A few months ago I got a call from my agent. That doesn't happen often enough for any actor so I always like it when they call. This time she said I had an offer from Matt Weiner to work for a day, maybe two, on Madmen. I immediately liked the idea of Mad Men but I wasn't so thrilled about the "one or two day" thing. She said they would pay X dollars if it was one day and two times that if it was more than one. ("X" being a quantity quite a bit smaller than the "X" I was used to in days gone by), but the thing is, days had gone by and much had changed for me since "X" was a living wage. It was sounding like a very insignificant part on a very significant show. I asked my agent to get some details about the character. She said there were no details available. Excuse me?? I asked if there was a script. She said there was no script available. Excuse me?? I asked if the character was important to the story and she said that information was not available. Excuse me?? All she could say was one day for X dollars and two times for more than one day, beyond that, nothing. What to do? I had been acting for more than 30 years and had never been asked to show up for work without knowing whom I was playing. It went against all my years of training. Why, I had to build a character! I had to write a biography! I had to dig into my Stanislavski, Boleslavsky, Strasburg, Hagen, Katselas and Moss and breath life into an ephemeral non-existent being that would occupy my body whenever it heard the word, "Action!"
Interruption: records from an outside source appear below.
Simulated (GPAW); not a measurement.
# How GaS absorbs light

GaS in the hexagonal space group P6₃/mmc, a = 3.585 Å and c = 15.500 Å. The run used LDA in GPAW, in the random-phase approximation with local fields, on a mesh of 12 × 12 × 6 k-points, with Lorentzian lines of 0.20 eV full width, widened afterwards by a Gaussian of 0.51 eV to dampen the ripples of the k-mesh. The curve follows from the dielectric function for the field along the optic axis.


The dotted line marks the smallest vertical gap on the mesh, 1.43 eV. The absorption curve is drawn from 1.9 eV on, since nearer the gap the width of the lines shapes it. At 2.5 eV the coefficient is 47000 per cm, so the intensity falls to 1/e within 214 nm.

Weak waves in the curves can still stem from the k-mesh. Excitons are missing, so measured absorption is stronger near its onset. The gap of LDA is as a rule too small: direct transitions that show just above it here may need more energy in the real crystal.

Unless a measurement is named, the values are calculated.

How could I create without knowing what I was creating? And why would I do that for just one day and for "X," for God's sake! My ego was not pleased. But then I heard the voice of Lee Strasberg, my teacher in the '80s, "There are no small parts... etc." All of my teachers had repeated that mantra over and over throughout the years and I began to feel like a very small actor, indeed. I checked my calendar. I wasn't doing anything special on the day I was supposed to show up for the unknown part so I called my agent and told her that I would do it as long as they could guarantee that I would not turn out to be a gay pedophile. That's where I drew the line! I had just spent a spectacular two seasons on Shameless most gratefully and most shamelessly playing a shameless gay pedophile for the incomparable John Wells and the last thing I needed was to set that particular hook. I showed up for work, they put me in a tux, gave me some big glasses to wear and told me my name was Jim Cutler and that I had bad breath. They also told me that I liked girls and that my name was on the door of the firm where Peggy had gone to work during the preceding season. Whew!

The following week, I got a check and was asked to come back for more. Whew!

Just to be clear, my long hiatus from the business was not entirely unintentional. After LA Law, I became obsessed with climate change and some new technologies that might help mitigate its effects and I focused a lot of my attention there. I also got married and started a family while Hollywood moved away from Hollywood. Hollywood's exodus from itself worked out well for me because I vowed to stay close to the family and, since most of the work was in a different time zone, I got to put my kids to bed most nights for a decade or so. I did have mouths to feed, however, and that meant taking some funky jobs in town to make ends meet. Most of those gigs turned out to be much cooler than they first appeared so I got lucky there. I got lucky again when I was asked to meet Larry David for a part on Curb Your Enthusiasm. I'm convinced that whole thing was a mistake and that Larry David would not have seen me if he had really known who I was. But that's a moot point now because he laughed when I read with him and the next thing I knew I was Big Dog telling Larry David to go f**k himself on TV and I was officially "back in the game." Thank you, Larry David. Thank you, John Wells. Thank you, Matt Weiner. Whew!